Saturday, June 18, 2011

a self-serving tale

So, finally getting back to Rollins...

Not that I've read every clever story in his little book, but I skipped a bit, and read the last clever little story, which he calls "The Heretic", pp 179-184.

The story is about a man who is being tried for teaching heresy. After being sentence to death, the man asks the judge to allow that he himself should pick the person from the crowd of onlookers who will set the fire that will kill him. The judge agrees, and on the day of his execution, the man puts his choice in this way:

"I stand before you now, helpless as a child, condemned to death for heresy. I am guilty as charged, for I have held a distorted, muddied, and inaccurate view of the divine. I have only one request: that I be set alight by one among you who is innocent of this charge."


And the moral (if 'moral' is the right word for it) of this tale is...

Here the issue concerns the idea of distorting the image of God. This young man has been found guilty of propogating a false vew of the divine, and yet the young man knows this and freely admits it. However, he refuses to repent, for to do this would imply that there is a view of God that is not distorted, namely the view of the religious authorities at the time.

In this story we are led to ask whether knowing and admitting that one speaks inaccurately about God would actually be preferable to the claim that we can speak accurately about the source of faith. People may respond that this is all very well, but that some ways of describing God are healthy and some are unhealthy. Here I would wholeheartedly agree. The question here, however, is not how we judge between orthodoxy and heresy, but rather how we judge between good heresy and bad heresy. Another way of putting this is that we must question the difference between the heresy of orthodoxy, in which we dogmatically claim to have the truth, and the orthodox heresy, in which we humbly admit that we are in the dark but still endeavor to live in the way of Christ as best we can.

And so endeth the book.

Your story is imagined.

So, basically, his claim is that there is no such thing as orthodoxy and heresy. There is no way of knowing if what we say about God is true or not. We can't say that anything we say about God is not distorted, we can have no true knowledge of God, we can never know if anthing we claim to think about God is really true or false. The only thing we can really do is stumble along blindly, never knowing if what we believe is true, all beliefs about God being equally valid or invalid, and we should not claim that anything we say or believe about God is really true.

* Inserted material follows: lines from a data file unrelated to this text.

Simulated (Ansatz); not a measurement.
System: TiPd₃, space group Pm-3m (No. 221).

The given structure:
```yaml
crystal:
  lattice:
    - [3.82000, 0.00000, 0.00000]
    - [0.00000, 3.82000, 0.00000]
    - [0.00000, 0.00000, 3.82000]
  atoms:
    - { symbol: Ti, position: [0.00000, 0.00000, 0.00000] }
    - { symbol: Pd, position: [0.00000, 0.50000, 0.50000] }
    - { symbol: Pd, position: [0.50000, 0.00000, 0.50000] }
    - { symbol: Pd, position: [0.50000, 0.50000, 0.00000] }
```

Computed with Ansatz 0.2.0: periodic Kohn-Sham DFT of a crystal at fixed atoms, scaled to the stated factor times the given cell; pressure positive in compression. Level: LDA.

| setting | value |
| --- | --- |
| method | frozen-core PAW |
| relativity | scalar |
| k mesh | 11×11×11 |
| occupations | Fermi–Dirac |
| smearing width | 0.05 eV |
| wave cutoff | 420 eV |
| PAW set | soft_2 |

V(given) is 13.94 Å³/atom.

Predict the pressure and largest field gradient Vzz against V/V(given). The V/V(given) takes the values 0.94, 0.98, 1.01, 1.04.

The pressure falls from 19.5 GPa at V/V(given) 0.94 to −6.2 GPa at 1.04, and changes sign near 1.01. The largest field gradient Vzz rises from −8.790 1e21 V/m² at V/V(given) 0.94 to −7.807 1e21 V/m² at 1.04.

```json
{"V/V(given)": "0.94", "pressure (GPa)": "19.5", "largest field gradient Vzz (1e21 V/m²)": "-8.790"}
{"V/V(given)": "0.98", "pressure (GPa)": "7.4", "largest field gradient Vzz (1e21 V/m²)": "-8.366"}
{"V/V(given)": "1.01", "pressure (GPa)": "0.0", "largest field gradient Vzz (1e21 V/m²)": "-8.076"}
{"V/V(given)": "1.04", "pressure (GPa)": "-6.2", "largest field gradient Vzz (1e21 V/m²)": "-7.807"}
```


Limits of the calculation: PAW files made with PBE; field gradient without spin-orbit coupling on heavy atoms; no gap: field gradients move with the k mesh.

So, anyone else ready to slit their wrists? Well, me, neither, but if I really believed this hopeless drivel of Rollins', I might just find it tempting.

Because, really, if anything I believe or say about God is just as valid anything else I may say or believe, than there is no point. If I believe that God is a space alien from the far-off galaxy of XRginTEanoapfOHPQps, then how is that any less valid than believing that God is beyond the material world, the maker of the Universe? If I believe that God wants us to burn all kittens in a big bonfire, how is that less valid than say that God cares about the created world?

And that last part brings up the cheat Rollins tries to sneak in. He talks abot how we blindly "endeavor to live in the way of Christ as best we can", but if there are no valid beliefs about God or about Christ, if all we say or believe about them is heresy, than how can we know what this "way of Christ" is? How can we know the best way to live it? Or, for that matter, how do we know that is the best way for us to live?

We cannot say that. By his own definition, Rollins forbids us to dogmatically say that we know the truth, and that excludes even the claim that we know the way of Christ, that we know the best way to live that way, and that it is the best way for us to live. It is simply a choice, and if others choose other ways--the ways of Mohammed, the ways of Kali, the ways of Rasputin, the ways of Hitler--than we are forbidden to say that they are wrong.

Oh, sure, Rollins tries to sneak in the idea that there are healthy and unhealthy ways of describing God. But then, we have to say that we know what the standards for health are, that they can be universally agreed upon. But if one group believe that it is healthy to have a god of new-agey love and acceptance, and another believes it is healthy to believe in a god who glories in blood and death and destruction, how are we to say that one is acceptable and the other isn't, or if either is acceptable? If one group thinks God likes diversity, but another thinks God would like it best if all people looked the same, then, pray tell, how are we to decided which is really God's preference?

Finally, notice what is completely missing from Rollin's little spin. There is no notion that we have an acceptable, reliable source of information concerning God. There is no mention the God has revealed Himself to us, has told us things about Himself, has in times past directly spoken to prophets, and those prophets put His words on whatever they had available to write upon, that those words have been divinely preserved, have been translated into our tongue so that we can know God, so that we can have true and reliable knowledge about Him, so that we can indeed distinguish true things to believe about Him and false, heretical things.

We have the Bible, God Holy Word. We have reliable knowledge about God. We can know for sure the some thing said about God are rank nonsense, because we have what God has revealed about Himself.

So, I find Rollins' clever little story and commentary to be incredibly self-contradictory, and in the end self-serving to his own ends of not being held accountable for the heresies he teaches. But he chops off his own feet, for if all words about God are equally valid, then Rollins has no right to say that his views are better or worse than anyone else's.